First Reading: Wisdom 1:13-15, 2:23-24
We're Better Than That
13 God did not make death,
nor does he rejoice in the
destruction of the living.
14 For he fashioned all things that
they might have being;
and the creatures of the world are
wholesome,
and there is not a destructive drug among them
nor
any domain of the netherworld on earth,
for justice is undying.
23 For God formed man to be imperishable;
the image of his
own nature he made him.
24 But by the envy of the devil, death
entered the world,
and they who belong to his company experience
it.
New American Bible
Have you ever felt unworthy? Have you shaken off those feelings?
At least at one point in life, everyone feels they are undeserving or unworthy. Usually this feeling stems from disappointment or futility. I'm incapable. Life isn't going my way. I just can't please others. The only way to shake those feelings is to reaffirm faith in God. God didn't make us so we could wallow in our self pity. We're better than that.
Faith can be a good defense against those thoughts of limitation, even depression. Faith tells the world that God's in charge. He made us for himself. And we are his children. Evil and fatalism have no room in a life with God.
The verses above from the book of Wisdom (also called "The Wisdom of Solomon") form a loose defense of Judaism in the centuries before the birth of Christ. This defense was set against the Hellenistic world, a culture that tolerated many gods and reduced religion to the cultic manipulation of those gods. Unlike the Greeks who viewed faith as a social function, the author of Wisdom urged his readers to take their faith to heart, to make a relationship with YHWH personal. It also defended the peculiar tenet of resurrection found in Pharisaical Judaism.
Chapter 1 in Wisdom wove morality and eternity together. The righteous man will enjoy the resurrection. Indeed, God did not intend death when he created the cosmos, nor does he enjoy the death of his creatures. Just as his virtues are unending, so is humanity, for death is, by definition, unjust.

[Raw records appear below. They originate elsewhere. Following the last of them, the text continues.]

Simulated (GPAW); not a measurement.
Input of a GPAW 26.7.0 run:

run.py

Chapter 2 took a different tack. It defended the doctrine of the resurrection against the Hellenistic view of fatalism. Life, according to Wisdom 2, is not merely subject to the whims of the gods or a universe that is indifferent to one's actions. It is not empty or useless. The shortness of life does not excuse selfishness or the oppression of the good by the selfish. One's actions in life have consequences. YHWH created everyone for immortality. Evil deprived humanity of that gift.
Why are we better than the opinion the world has of us? We are better because God made us for himself. He is the eternal God, and he shares that gift of forever with us. Evil and fatalism cannot take that gift away from us.
How does your faith in God bolster your hope in eternal life?